Juana Azurduy’s statue stands as a re-conception of Argentine identity, one that recognizes and celebrates historically marginalized peoples: the First Nations and women. Interestingly, sculptor Andrés Zerneri’s initial sketch of the monument included a multi-figural group of independence heroes; however, President Kirchner asserted that only Juana should be represented. This change, from a male group to a female individual, puts the focus on a woman’s narrative and highlights the absence of female memorials in Argentina (Lerer 2018). Zerneri later said the Azurduy monument provides Argentines with “a way of seeing our identity,” articulating “not just a representation of our shared past, but also a call for future action” (Frei 2019).

Yet, the statue remains controversial. After the decision to move the Columbus statue to the fringe of the city, outraged demonstrators circled the plaza (Frei 2019). The Italian-Argentine community filed lawsuits against the government, and the dispute went to Argentina’s Supreme Court (Lerer 2018). The decision became a flashpoint between President Kirchner’s center-left government and conservative Buenos Aires Mayor Mauricio Macri. Additionally, the one million dollars donated toward the monument sweetened an energy deal between Bolivia and Argentina— the statue was the result of several motives, not all of them socially progressive (Lerer 2018).

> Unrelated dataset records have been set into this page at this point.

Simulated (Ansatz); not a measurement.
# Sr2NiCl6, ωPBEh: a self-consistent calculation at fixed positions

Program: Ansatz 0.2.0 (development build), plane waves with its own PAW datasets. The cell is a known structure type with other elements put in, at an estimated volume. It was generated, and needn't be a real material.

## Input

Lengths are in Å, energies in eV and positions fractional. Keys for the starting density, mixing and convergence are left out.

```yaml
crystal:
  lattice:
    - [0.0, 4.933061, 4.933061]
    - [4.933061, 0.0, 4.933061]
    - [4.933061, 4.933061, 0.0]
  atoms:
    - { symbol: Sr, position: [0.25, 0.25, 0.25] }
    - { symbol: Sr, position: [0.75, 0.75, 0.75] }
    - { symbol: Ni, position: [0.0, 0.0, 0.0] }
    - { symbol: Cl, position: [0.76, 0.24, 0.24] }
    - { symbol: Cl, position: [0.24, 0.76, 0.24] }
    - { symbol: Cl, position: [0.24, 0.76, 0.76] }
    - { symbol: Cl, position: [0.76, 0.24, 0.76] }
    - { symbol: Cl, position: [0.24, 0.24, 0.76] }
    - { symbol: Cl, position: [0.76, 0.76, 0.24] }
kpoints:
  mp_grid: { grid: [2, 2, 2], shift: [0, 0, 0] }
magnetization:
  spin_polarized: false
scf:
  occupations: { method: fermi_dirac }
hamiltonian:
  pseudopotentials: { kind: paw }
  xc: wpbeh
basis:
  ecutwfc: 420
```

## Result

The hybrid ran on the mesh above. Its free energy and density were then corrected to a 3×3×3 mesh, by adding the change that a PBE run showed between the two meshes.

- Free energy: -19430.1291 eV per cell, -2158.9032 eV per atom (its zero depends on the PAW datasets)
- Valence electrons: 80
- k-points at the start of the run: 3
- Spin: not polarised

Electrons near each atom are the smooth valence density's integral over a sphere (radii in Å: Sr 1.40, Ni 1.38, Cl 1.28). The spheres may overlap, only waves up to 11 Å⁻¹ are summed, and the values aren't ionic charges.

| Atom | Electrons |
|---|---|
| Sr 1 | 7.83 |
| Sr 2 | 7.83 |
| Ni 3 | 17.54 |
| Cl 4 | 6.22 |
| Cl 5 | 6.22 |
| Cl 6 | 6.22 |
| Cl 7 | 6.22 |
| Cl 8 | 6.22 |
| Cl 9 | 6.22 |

The limit of using these two statues as a comparison of conflicting views on Argentine identity is that these statues are known and seen by only a small percentage of the Argentinian population. The statues were commissioned by political elites, and their discourse was shaped by political motives— they are by no means representative of everyday Argentinian nationalism. However, I argue that Juana Azurduy’s statue is useful in highlighting the difficulties of defining and representing Argentine ser in the public sphere. Though the replacement of Columbus is seen as an affront to some immigrant communities, Juana’s presence in the Plaza Del Correo is a triumph in the fight for commemorative representation of historically marginalized peoples.